Phison’s official blog recently posted a compiled interview with the company’s Chief Technical Officer Sebastien Jean, where he reveals that upcoming PCIe 5.0 NVMe SSDs may get quite hot and could require active cooling. On the other hand, Phison is aware that such measures are impractical for laptops or small form-factor desktop PCs, and Jean also talks about ways to mitigate the rising temperatures without employing bulky cooling solutions. The first consumer grade PCIe 5.0 NVMe SSDs are expected to be available later this year, and, with Phison being the premier provider of SSD controller chips, the company has been testing out heat management solutions, as increased speeds, I/O throughputs and higher capacities can lead to greater heat generation.

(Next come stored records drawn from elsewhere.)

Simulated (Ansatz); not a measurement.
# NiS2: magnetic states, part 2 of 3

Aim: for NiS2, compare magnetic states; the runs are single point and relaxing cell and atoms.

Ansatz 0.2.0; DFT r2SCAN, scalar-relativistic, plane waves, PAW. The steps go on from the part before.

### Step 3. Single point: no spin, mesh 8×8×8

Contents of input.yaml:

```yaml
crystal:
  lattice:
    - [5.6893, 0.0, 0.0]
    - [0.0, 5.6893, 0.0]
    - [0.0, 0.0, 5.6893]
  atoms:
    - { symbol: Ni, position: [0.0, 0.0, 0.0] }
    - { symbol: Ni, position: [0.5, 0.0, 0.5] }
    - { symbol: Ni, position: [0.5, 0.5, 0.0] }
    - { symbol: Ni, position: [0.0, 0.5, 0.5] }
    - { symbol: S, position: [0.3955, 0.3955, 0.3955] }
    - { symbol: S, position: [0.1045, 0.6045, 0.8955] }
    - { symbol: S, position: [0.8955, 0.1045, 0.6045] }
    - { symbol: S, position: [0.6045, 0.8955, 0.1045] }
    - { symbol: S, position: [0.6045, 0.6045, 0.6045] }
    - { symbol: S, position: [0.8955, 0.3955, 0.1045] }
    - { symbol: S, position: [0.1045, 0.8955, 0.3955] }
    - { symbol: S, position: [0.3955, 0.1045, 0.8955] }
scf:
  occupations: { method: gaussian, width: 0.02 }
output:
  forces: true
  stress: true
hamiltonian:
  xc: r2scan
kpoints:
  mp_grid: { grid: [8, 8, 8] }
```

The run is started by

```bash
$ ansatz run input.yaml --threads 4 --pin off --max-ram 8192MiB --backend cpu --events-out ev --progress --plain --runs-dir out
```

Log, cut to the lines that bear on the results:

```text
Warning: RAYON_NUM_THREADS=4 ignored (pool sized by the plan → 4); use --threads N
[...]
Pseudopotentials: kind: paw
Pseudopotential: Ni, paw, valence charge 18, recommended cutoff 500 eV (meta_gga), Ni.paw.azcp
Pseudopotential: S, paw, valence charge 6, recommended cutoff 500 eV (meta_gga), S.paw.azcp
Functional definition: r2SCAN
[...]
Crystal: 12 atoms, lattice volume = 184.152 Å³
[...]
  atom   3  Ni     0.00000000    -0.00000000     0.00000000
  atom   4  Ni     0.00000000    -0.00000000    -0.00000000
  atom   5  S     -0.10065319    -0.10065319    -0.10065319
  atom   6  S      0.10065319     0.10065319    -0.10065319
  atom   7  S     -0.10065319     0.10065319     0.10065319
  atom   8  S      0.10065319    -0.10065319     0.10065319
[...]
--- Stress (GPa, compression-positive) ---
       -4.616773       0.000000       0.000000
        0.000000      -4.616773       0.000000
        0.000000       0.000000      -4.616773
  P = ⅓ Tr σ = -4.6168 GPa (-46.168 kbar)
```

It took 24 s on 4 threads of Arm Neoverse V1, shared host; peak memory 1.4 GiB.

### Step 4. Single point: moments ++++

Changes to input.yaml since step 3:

While PCIe Gen4 SSDs are most of the times fine without a heat spreader, Gen5 is upping the ante and Jean estimates that for each additional GB/s of speed, an SSD would require approximately one more watt of power. Since PCIe 5.0 typically operates at 10-12 GB/s, that would mean an additional 6 W over the current Gen4 designs. It might not seem much, but for tightly packaged NAND chips, this completely changes the thermal specs that need to be adjusted in order to avoid thermal throttling.
Jean continues by pointing out that NAND memory typically operates without problems between 0 and 70-85 degrees Celsius, depending on the memory grade. “And as heat goes up, retention of data in NAND goes down. The controller and all the other components […] are good up to 125 degrees Celsius, but the NAND isn’t, and the SSD will go into critical shutdown if it detects that the temperature of the NAND is above 80 degrees Celsius or so.” Optimal operational temperatures for SSDs usually range between 25 and 50 degrees Celsius.
One solution to keep PCIe Gen5 SSDs from getting too hot in laptops and compact desktop builds is to use smaller production nodes. Jean explains that NAND chips could get better thermal management by going down from 16 nm to 7 nm nodes. “Smaller process nodes can operate at higher frequencies with lower voltage. Also, less energy is needed to toggle the transistors, which in turn lowers the power used. Using less power means the SSD generates less heat.” However, this may also add to the production costs.
Another way to mitigate rising temperatures is the reduction of NAND channels. Thanks to an improved ONFI bus speed, “you no longer need eight channels to saturate the Gen4 and even Gen5 PCIe interface. You can potentially saturate the host interface with four NAND channels, and reducing the number of back-end channels reduces the total SSD power by typically 20 to 30 percent,” explains Jean.
For future SSD generations, Jean recommends changing the connector altogether. “The connector will become a bottleneck for future speed increases. So new connectors are being developed and they’ll be available in the next few years. They will greatly increase both the signal integrity and the heat dissipation capability through conduction to the motherboard. These new connectors may allow us to avoid putting fans on SSDs.”